Massive and strange ORA-00600 in alert log:

Errors in file xxxx.trc:
ORA-00600: internal error code, arguments: [25027], [21], [8536530], [], [], [],
ORA-00600: internal error code, arguments: [25027], [21], [8536530], [], [], [],
ORA-00600: internal error code, arguments: [25027], [21], [8536530], [], [], [],
….

CPU is 100%, too bad performance in database and so on.

Well, quick search on ORA-600 lookup tool, it tells hopefully, Oracle DATA DICTIONARY corrupted. What does it mean, I had not to drop the rollback segment once the database is up. Because it forced the active transactions in the rollback segment to be committed and so we might have to rebuild the database. Instead, once the database is brought up, I had to drop offlined rollback segment first, then drop tablespace itself.


04:00 AMToo bad – I corrupted database. What I could do, is I have to rebuild database. Rebuild means either restore and recover database until time and at least additional 5 hours (2 TB) or plan something else.

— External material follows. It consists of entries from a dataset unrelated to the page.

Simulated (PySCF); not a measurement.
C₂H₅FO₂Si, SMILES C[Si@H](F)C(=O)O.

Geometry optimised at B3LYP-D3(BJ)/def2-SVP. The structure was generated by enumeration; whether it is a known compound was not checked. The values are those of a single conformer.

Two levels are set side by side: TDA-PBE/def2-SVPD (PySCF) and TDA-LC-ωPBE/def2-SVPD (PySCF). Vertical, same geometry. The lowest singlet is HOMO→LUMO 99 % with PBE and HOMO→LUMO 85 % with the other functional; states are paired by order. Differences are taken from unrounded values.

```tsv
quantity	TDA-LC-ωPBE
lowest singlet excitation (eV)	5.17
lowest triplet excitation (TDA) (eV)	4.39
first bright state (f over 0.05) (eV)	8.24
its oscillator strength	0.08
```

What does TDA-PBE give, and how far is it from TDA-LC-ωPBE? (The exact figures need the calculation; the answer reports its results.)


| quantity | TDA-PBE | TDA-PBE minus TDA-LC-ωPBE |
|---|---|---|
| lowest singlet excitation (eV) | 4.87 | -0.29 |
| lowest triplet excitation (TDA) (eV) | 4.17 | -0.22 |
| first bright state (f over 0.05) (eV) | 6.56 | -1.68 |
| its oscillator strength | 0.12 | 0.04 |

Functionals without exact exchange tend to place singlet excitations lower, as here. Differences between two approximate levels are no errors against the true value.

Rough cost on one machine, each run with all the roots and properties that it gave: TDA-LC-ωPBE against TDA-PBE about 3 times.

I decided to use Transportable Tablespaces feature. Idea was that:

Export dump file of business tablespaces from problematic database.
Export dump file of logical structure (FULL=y ROWS=n) from problematic database
Create new database and import business tablespaces into new database using transportable tablespace feature
Import remain objects (procedure, packages, dblinks and etc) into new database.
Open database

It was successful and database opened.

However, it was great lesson what it can cause using hidden parameters without Oracle Support’s direct control.

5 comments:

Babu said...

Nice..

Babu
http://babudba.blogspot.com

Teymur Hajiyev said...

Welcome, Babu!

Unknown said...

Big risk, but great result

Punit said...

Really a god Job,
Similar situation i faced long time back but solved the problem after long hours by using hidden paramters.
but that happened in the day time.

Hayat Mohammad Khan said...

It nice article, we are facing this problem now.

We have shipped all the datafiles related to index table space showing courrpution, but it now asking for other data files which are not related to them...

ORA-10564: tablespace CASHL_IDX
ORA-01110: data file 31: '/dev/rcashdat14'
ORA-10561: block type 'TRANSACTION MANAGED INDEX BLOCK', data object# 559991
Wed Mar 19 12:01:51 2014

Asking for file# 50, which is not related to this index

Regards

Hayat Mohammad Khan
Senior DBA
PTCL,
Pakistan